A journey, yeah that's what I'll call it.
14 years ago
General
I still have a long way to go. Though, that's what life is, a long winding road. Even if one thinks it has an end, you keep going.
I'm going to miss the past, and I fear the future. But right now the present is something I'm grateful for.
So this closes a chapter of my life. A chapter I will not forget, but now I have a new book I'm willing to read.
To the chosen few who understands this, to the chosen few who understand "me". Thank you, thank you for this wonderful journey. May we continue it, and walk these roads, these separate, scary, ugly roads. Let us plant seeds of hope and of courage along the way and let us face these fears together.
I have to keep going, even if it looks dim. I have to.
Something random that came to my head.
Yet it felt like these words were meant to be said.
I have this crazy dream. I want to own my own gaming store. Something that makes people want to come in and play a game. If any of you have seen Card Fight Vanguard, Yu-gi-oh or any show dealing with card stores. That's what I want. Crazy, right?
I want to revolutionize the industry, business, whatever it's called. I want to teach games, to have people find an escape from reality. Something that I do quite a lot these days. I think some people would call it cowardice; maybe they're right. Though it's because of these games, that I can do so much. Communicating. I was good at it, but because of games, I met some pretty amazing people...and a lot of assholes...A LOT of them.

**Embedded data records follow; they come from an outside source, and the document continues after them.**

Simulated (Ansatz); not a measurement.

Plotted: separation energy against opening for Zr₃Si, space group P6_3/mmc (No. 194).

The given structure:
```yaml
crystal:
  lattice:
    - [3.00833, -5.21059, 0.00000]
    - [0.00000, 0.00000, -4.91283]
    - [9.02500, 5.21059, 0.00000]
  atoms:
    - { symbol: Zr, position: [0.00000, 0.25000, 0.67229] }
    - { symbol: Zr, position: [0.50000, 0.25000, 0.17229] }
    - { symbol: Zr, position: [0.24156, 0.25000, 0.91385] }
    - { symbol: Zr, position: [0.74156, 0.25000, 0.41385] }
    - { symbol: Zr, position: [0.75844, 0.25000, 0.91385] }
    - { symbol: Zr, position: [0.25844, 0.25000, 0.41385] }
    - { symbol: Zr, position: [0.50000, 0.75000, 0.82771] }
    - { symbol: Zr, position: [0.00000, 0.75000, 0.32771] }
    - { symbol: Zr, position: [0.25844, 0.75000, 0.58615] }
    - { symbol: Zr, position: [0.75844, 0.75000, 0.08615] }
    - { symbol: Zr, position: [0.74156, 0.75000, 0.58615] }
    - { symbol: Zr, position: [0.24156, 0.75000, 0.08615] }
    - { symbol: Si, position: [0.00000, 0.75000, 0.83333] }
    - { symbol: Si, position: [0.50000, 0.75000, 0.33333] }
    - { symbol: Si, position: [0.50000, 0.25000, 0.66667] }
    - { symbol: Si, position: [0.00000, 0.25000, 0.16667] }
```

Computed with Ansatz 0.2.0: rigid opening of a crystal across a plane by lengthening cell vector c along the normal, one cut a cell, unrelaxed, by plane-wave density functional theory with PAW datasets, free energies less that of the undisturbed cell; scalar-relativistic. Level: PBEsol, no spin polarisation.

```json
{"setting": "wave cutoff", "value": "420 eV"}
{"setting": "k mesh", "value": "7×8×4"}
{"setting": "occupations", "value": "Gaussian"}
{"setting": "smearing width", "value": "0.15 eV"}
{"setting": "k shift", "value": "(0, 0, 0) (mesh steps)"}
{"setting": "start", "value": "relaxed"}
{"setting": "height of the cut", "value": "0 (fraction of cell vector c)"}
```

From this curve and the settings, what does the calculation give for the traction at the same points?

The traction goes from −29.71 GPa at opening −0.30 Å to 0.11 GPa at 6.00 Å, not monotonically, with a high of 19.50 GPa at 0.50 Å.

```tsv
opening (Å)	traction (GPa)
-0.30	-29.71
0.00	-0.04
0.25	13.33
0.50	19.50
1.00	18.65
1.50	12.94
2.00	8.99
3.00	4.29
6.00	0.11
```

The first game I remember playing that was social was Poke' mon the card game. It is now known as the Poke' mon TCG (Trading card game). It was one of the most popular games during my childhood. My mom didn't spoil me, like some of the kids in my class, so I worked hard to get a deck, namely getting grades above a D in math...Yes I sucked that badly at math...still do. (Letters and numbers do not MIX!) I also had to do a bit more chores if I remember correctly.
Needless to say. I got a deck (apparently my mom found a coupon for them xD I don't see those as much). As I was about to start bring my cards to school, they banned Poke' manz due to an incident involving a child. I was absolutely irked. Went through all that and I couldn't play...not like I knew how to play. That rule book was confusing, for me at least.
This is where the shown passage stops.